Seven years ago, I went to bed happily married and woke up a widow and single mom to 7 kids.

Dan was my first boyfriend and only boyfriend. We met in youth group, were high school sweethearts and went to college together. We married just after I turned 20, the first day of the rest of our life.

That naïve girl had no idea the rest of our life would end so early.

The night before we’d had pizza together as a family, the kids had gone to bed and we’d said goodnight like a thousand other ordinary nights.

Somewhere in the dark early morning hours, I heard Dan breathing funny. “It’s just a nightmare, Hon,” I said, nudging him to wake him. But when his breathing continued, I realized this was different.

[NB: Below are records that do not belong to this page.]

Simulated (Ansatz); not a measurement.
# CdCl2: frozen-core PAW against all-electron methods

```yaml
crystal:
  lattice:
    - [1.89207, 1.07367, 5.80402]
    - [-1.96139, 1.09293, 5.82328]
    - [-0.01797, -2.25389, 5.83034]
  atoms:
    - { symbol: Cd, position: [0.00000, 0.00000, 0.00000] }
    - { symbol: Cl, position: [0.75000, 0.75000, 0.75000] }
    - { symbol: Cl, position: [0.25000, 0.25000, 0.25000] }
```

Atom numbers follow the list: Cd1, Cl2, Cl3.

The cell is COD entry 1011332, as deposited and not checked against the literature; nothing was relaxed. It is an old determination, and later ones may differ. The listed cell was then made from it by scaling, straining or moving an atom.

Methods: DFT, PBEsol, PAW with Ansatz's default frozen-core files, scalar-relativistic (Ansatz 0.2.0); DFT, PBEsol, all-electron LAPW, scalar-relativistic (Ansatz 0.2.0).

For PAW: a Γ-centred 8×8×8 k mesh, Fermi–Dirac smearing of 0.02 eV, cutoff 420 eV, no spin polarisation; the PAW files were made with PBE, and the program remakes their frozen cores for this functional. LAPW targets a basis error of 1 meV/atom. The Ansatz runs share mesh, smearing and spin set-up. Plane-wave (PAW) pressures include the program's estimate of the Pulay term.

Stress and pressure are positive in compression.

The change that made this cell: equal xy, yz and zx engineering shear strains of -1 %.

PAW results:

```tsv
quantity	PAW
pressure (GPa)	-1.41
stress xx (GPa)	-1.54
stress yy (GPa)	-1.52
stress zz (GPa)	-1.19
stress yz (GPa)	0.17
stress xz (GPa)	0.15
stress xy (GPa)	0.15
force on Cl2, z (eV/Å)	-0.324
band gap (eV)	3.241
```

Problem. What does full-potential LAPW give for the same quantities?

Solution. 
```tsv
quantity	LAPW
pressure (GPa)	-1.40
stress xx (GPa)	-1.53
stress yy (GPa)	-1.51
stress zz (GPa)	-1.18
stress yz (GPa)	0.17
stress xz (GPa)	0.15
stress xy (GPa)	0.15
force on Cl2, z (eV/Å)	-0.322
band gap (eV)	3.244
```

I flipped on the overhead light and could see immediately something was wrong. I cried out to Dan and my older children heard and ran in. We started CPR as the 9-1-1 operator walked us through and within minutes the paramedics arrived.

Good, I thought. He’s in good hands now. Is he gonna be mad when he wakes up and realizes he has to miss work.

But within the hour, the ER doctor would take me into the room you never want and gently explain they’d worked for over an hour and had never been able to revive him.

And just like that, every bit of life shattered.

Tomorrow’s plans, next week’s to-do’s, long-held dreams were gone and would never be again. It felt like I’d been ripped in two leaving raw and ragged nerves exposed.

Our life hadn’t been perfect, but it had been full and good. Now every morning, I woke to gut-wrenching grief, deep missing, a constant ache of loneliness, fear and despair.

And even worse was pain I felt for my children’s loss that I couldn’t fix.

What do we do when life as we know it has imploded and the future is a blank, black hole?

Navigating deep grief for the first time, I found three anchors that held me in grief.

1. A daily exchange in the Word

Every morning, I’d get away by myself for time in the Word. I cried and told God this was too hard. I couldn’t get myself through grief much less raise seven grieving children.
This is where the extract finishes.